Quick installation D-Link router April 26th, 2007

Up to now, I have shied away from installing Internet telephones. Sure I have downloaded and installed Skype, just as a software telephone. No one can call me unless I am actually running the phone which is not often. I have just found Skype not easy to use because I have to do too much work to make a call, and I am not sure people who would call me would see that I am on and available to talk.
Over the past three weeks I have been playing around with hardware, you know, routers, a telephone and a telephone converter. With the telephone converter I have been given a local phone number. The telephone converter connects to the Internet via a router.
The trouble with my old Linksys router is that everyone 20 minutes or so, the telephone connection, via the network, was dropped by the router. To use the phone we would first have to reboot the router everytime we wanted to dial anywhere.

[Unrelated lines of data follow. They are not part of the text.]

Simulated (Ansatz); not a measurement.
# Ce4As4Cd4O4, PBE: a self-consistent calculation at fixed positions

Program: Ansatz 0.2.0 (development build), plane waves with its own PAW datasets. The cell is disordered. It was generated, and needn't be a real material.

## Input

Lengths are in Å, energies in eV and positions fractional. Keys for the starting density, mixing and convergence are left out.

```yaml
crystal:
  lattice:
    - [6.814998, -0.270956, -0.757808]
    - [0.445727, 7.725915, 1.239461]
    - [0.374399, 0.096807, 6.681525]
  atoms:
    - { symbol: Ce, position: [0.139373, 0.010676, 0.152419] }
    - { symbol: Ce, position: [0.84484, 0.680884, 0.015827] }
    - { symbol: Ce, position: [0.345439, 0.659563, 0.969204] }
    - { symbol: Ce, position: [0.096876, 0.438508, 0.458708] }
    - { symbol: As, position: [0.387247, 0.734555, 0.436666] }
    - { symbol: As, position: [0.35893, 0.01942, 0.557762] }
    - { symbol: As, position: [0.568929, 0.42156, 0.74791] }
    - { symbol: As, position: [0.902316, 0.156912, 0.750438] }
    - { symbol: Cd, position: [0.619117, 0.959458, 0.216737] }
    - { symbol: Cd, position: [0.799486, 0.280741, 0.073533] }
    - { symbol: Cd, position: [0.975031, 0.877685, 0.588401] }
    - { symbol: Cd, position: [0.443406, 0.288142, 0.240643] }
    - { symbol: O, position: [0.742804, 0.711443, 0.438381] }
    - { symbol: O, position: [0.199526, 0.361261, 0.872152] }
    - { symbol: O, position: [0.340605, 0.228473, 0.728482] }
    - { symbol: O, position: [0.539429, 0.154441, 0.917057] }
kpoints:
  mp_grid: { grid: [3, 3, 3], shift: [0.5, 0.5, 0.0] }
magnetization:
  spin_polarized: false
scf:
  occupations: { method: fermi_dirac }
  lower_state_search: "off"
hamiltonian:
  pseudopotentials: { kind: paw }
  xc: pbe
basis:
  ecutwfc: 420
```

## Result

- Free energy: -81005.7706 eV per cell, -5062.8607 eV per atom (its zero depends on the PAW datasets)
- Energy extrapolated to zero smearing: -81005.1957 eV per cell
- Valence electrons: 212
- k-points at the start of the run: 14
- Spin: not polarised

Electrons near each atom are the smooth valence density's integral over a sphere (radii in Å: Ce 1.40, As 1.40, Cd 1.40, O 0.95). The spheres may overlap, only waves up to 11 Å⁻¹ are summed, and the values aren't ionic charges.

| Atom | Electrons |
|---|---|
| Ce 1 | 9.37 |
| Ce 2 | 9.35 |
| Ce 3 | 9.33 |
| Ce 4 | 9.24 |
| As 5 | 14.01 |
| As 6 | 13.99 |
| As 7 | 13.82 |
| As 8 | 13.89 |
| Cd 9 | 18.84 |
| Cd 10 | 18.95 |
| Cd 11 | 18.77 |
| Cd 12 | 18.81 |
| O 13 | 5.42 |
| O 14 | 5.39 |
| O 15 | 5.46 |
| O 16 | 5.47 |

While it was not a big purchase, I bought a D-Link Di-524 to replace the Lynksys. What a great product to buy and install. A little booklet included in the pack labeled "Quick Installation Guide". Followed that to the letter and the product was up and running my four computer network. I installed the network phone. Five hours later the phone has not been dropped. Good steady signal.
All products need to be as easy to adopt and install as the D-Link. A Ubuntu computer, two Microsoft Windows XP, and one Windows Vista networked including a telephone connection through the network to the Motorola Cable Router, all installed with one Wizard. The D-Link Wizard was easy to use and made the network operable in two minutes after it was all plugged in.